Fruit exports to Pakistan from Kandahar cut in half
Exporters claim incurring huge losses as a result of the increase in import duty that comes at a time when the harvest season of grapes, melons, watermelons and other fruits has peaked.
In Afghanistan’s current circumstances, Pakistan is considered the only market for these fruits.
The Fresh Fruit Traders Union head in Kandahar, Haji Nani Agha, told Pajhwok Afghan News Pakistan had increased tax on fruits from Kandahar and as a result, traders suffered huge losses and they had extensively reduced exports to the neighbouring country.
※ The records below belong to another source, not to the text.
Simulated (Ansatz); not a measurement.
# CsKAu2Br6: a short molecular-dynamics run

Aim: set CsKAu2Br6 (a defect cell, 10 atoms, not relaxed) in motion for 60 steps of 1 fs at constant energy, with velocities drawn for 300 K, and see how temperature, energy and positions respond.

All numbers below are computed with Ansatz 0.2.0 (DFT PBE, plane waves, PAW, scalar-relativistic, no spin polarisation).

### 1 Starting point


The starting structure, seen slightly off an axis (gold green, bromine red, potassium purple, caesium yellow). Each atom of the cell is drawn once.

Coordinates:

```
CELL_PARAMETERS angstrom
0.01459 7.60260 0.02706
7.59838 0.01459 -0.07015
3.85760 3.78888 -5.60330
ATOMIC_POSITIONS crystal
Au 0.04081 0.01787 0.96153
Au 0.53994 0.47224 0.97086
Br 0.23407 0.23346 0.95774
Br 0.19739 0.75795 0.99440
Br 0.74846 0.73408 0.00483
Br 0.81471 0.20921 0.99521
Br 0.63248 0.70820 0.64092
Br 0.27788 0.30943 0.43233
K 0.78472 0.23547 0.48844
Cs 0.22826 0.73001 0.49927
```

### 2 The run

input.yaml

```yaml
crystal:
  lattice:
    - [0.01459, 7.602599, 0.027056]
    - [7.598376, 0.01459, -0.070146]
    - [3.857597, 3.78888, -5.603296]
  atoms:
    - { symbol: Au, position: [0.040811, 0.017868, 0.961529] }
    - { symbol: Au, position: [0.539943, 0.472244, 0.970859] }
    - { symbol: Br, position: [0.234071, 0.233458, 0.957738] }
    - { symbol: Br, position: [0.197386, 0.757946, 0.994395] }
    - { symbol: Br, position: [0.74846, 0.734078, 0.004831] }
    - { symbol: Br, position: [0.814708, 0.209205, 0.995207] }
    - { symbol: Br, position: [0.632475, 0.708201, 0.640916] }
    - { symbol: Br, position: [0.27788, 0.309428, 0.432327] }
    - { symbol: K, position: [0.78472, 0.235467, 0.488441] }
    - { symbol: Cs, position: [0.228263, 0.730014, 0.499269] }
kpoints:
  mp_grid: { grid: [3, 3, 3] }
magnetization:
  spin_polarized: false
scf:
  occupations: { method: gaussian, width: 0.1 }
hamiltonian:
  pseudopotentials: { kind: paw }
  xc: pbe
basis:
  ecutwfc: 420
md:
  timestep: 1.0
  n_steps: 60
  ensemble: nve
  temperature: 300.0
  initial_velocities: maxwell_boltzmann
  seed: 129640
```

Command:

He said previously Pakistan would charge 25000 afghanis per 10 tonnes of fruits, but the tax had been increased to 75,000 afghanis, which the Afghan traders could not afford to pay.
He said the tax had been increased at a time when grapes, melons, watermelons and other fruits in Kandahar were being harvested and Afghan traders had no alternate route and market to shun exporting their goods to Pakistan.
He said many traders had stopped exporting fruits to Pakistan and were selling the harvests inside Afghanistan at low rates.
He said daily 20 trucks loaded with fresh fruits entered Pakistan from Afghanistan compared to 40 trucks before the increase in tax.
He said the trucks carrying fruits to Pakistan belonged to Afghan traders who had signed contracts with Pakistani dealers and had received money and therefore they had no option but to export fruits.
The trader said Pakistan always increased taxes and blocked roads against Afghan trucks at peak seasons in order to weaken Afghanistan’s economy.
He urged the government to find an alternate market for Afghanistan fruits because Pakistan could not be a reliable market.
He said it would be better option if the Afghan government paved the way for exports through Chabahar port in southeast Iran and through Tajikistan.
Another trader, Haji Aziz, said the Pakistani Consulate in Kandahar had assured Afghan traders that there would be no problem in export of fruits to Pakistan this season, but the country increased import duty as soon as the harvest season arrived.
He said Afghan traders used to sign contracts with Pakistani traders ahead of the harvest season and receive money from them in advance.
He said the Afghan traders had no option but to export fruits in compliance with the contracts. He said they could have avoided losses had Pakistan increased import duty before the contracts were signed.
Due to the increased tax, grape orchard owners had no option but to sell their harvests inside Afghanistan or process the grapes into raisins.
Haji Aziz also urged the government to find an alternate transit route and arrange cargo planes for Afghan traders to export their goods to foreign countries.
Currently, 60 to 70 cents were charged on each kilogram of fruits carried in cargo planes abroad but if the government reduced the rent by a half and encouraged private airlines, it would enable traders to export their goods even to the Europe and the United States, the trader said.
Kandahar Chamber of Commerce deputy head Eng. Abdul Baqi Bena confirmed Pakistan had increased import duty on Afghanistan fruits, saying the exports had declined by a 40 percent.
He said they had contracted the Pakistani Consulate in Kandahar and Joint Afghanistan and Pakistan Chamber of Commerce officials in Kabul, but there had been no positive result so far.
He said it would have no benefit even if the issue was resolved because the harvest season would end until practical steps were taken.
He said the increase in tax had prompted many Afghan traders stop export of fruits to Pakistan and suspend contracts with Pakistani traders in this regard.
The trader representative acknowledged Pakistan always created problems for Afghan traders during peak seasons and as a result, they incurred losses each year.
He said the government should protect Afghan traders from cruel Pakistani tactics and should find alternate routes for their exports.
Despite the increase in tax, so far more than 5000 tonnes of grapes had been exported to Pakistan, Bena said.